Full and Free Lives: Social and Economic Opportunity Among Formerly Incarcerated Individuals
Byrd, Kymberly Lynette
0000-0002-1996-6572
:
2022-03-23
Abstract
Many formerly incarcerated individuals are experiencing nominal freedom (Lateef, 2019). They occupy a “parallel universe” where discrimination, stigma, and exclusion run rampant (Alexander, 2010, p. 94). If we wish to build a world where these individuals experience full and free lives after incarceration, we must examine the barriers and facilitators to social and economic opportunity among this population. The first paper describes the world as it is, the second paper explores the world we are building, and the third paper imagines the world as it could be for formerly incarcerated individuals.

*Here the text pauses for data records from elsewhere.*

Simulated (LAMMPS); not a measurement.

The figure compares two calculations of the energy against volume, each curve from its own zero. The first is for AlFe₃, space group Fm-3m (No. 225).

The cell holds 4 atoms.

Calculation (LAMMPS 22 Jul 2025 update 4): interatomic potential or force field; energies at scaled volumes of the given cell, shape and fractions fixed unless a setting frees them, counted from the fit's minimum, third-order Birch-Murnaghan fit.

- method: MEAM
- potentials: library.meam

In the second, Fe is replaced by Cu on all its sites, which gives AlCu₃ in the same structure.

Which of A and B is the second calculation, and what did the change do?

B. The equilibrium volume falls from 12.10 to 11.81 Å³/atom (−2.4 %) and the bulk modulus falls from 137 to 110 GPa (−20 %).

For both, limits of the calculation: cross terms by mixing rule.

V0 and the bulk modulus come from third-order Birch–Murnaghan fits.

The first paper focuses on carceral citizenship as a barrier to social and economic opportunity. Carceral citizenship refers to the legal and extralegal sanctions imposed on the formerly incarcerated, their families, and the communities where they reside (Miller & Alexander, 2016). This paper explores how the formerly incarcerated navigate carceral citizenship. The findings from this paper demonstrate that carceral citizenship has produced an alternate reality for the formerly incarcerated where they are navigating a social landscape of constrained, limited possibilities.
The second paper examines a social enterprise, prison entrepreneurship program, and reentry court committed to building a better world for formerly incarcerated individuals. Each of these organizations employ asset-based approaches to facilitate social and economic opportunity. Participants were asked to describe the skills, knowledge, and connections they cultivated in these programs. The findings from this paper demonstrate the importance of relationship building in reentry programming. The connections participants cultivated are their most valuable asset.
The third paper offers an abolitionist vision for reentry to imagine the world as it could be for formerly incarcerated individuals. Abolition aims to render prison obsolete by solving the social problems that drive mass incarceration (Davis, 2003). It is a structural and systemic intervention that can create the social and economic conditions for full and free lives after incarceration. In this paper, formerly incarcerated individuals reflected on full and free lives after incarceration and described their best possible futures. Their vision can be achieved with the social and economic transformation that abolition demands.